New Delhi

To begin our tour of India’s capital city, Shelley, Anne, John (the 1st) and I took a bicycle rickshaw ride through the streets of “Old Delhi,” an area within the city that was once the capital of the Mughal Dynasty, which existed prior to the British Raj.  This area of New Delhi remains a vibrant cultural center for the city and maintains a very dense population.

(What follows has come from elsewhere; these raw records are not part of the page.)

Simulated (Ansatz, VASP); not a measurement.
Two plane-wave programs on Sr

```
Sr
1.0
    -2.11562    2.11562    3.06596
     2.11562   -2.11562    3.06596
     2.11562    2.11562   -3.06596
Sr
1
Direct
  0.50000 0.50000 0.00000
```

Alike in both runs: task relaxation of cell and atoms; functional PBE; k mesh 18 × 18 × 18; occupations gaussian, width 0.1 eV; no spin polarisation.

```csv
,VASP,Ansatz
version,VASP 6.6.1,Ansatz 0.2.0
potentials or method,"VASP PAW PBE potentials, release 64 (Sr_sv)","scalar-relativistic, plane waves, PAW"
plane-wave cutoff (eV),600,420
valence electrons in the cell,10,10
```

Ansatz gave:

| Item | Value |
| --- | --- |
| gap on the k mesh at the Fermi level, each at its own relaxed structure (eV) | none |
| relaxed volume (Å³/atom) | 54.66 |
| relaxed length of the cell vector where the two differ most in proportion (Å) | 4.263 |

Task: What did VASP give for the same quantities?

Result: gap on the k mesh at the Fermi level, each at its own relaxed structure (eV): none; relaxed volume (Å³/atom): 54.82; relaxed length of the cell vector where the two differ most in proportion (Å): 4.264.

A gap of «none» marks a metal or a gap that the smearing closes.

Touring Old Delhi is an experience not easily described in words.  I’ll let these pictures and videos speak for themselves.

      

After our morning in Old Delhi, we visited the Mahatma Gandhi memorial.  The memorial consists of a large, black marble platform that marks the location of Mahatma Gandhi’s cremation.  While we were there, there was a continuous line of visitors waiting to look upon the memorial and we saw many school groups, like the one seen in this picture.  When entering the memorial, we all removed our shoes as a sign of respect.

Before travelling on to Agra, we visited Humayun’s Tomb, a site that gained UNESCO World Heritage Site status in 1993.  This tomb, commissioned in 1562 for Humayun, the second emperor of the Mughal Dynasty, is historically important because it is the first tomb of its kind on the Indian subcontinent.  Shah Jahan, Humayun’s descendant and fifth emperor of the Mughal Dynasty, would go on to build the Taj Mahal and many other grand buildings, each of which owe many aspects of their design to this very first Indian garden-tomb.